Inkjet vs chemical prints

Started 2 months ago | Discussions thread
mike earussi Veteran Member • Posts: 8,231
Re: Inkjet vs chemical prints

NAwlins Contrarian wrote:

If you are just talking about having them printed for you by a lab, for color inkjet wins by a landslide in longevity and color range. You also have a much wider range of papers to choose from in the ink jet world.

We really need to differentiate typical lab inkjet prints versus high-end lab inkjet prints. The large majority of typical commercial lab inkjet prints, often called 'dry lab' prints, use dye inks similar to home photo printer dye inks, and papers similar to both home inkjet glossy and luster, and typical wet-lab (RA-4 process) color papers. I have seen no evidence that they offer substantial advantages over wet-lab / RA-4 process color prints.

The prints that can have substantial advantages in longevity and color range are pigment-ink inkjet prints on high-end 'art' papers. But then they tend to cost a lot more. And to get the color range, you probably have to use and upload them in a color space wider than sRGB.

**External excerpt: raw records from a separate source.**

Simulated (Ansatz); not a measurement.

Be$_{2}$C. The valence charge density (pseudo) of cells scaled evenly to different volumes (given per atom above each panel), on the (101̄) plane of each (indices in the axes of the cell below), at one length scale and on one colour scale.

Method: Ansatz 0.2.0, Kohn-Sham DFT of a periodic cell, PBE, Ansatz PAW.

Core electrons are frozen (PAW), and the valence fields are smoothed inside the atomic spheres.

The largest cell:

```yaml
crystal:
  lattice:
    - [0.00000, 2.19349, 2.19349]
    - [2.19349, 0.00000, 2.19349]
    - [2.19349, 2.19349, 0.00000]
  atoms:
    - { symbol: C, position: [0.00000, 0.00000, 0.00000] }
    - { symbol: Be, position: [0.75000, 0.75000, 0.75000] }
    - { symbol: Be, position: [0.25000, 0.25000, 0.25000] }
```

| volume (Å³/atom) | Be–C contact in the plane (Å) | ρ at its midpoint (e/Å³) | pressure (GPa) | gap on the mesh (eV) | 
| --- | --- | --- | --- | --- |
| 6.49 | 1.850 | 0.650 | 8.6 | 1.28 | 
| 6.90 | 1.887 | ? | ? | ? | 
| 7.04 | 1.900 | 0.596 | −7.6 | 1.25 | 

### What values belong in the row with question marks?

My local Costco uses a Epson 7880 and OEM inks and prints on Fuji luster paper with excellent quality, and only charges $9 for a 20x30.

For lab black and white the edge goes to wet prints but it's really close. Longevity is slightly better or the same as pigment inkjet prints. The range of papers is far larger for inkjet.

I was disappointed but not shocked to read the recent posts from Mark McCormick of Aardenburg about optical brightening agents in black and white papers for wet processing (e.g., and The takeaway appears to me to be that for prints on display, OBA yellowing in current and recent-decades B&W wet papers makes them on the whole less archival than pigment inkjet prints on OBA-free papers.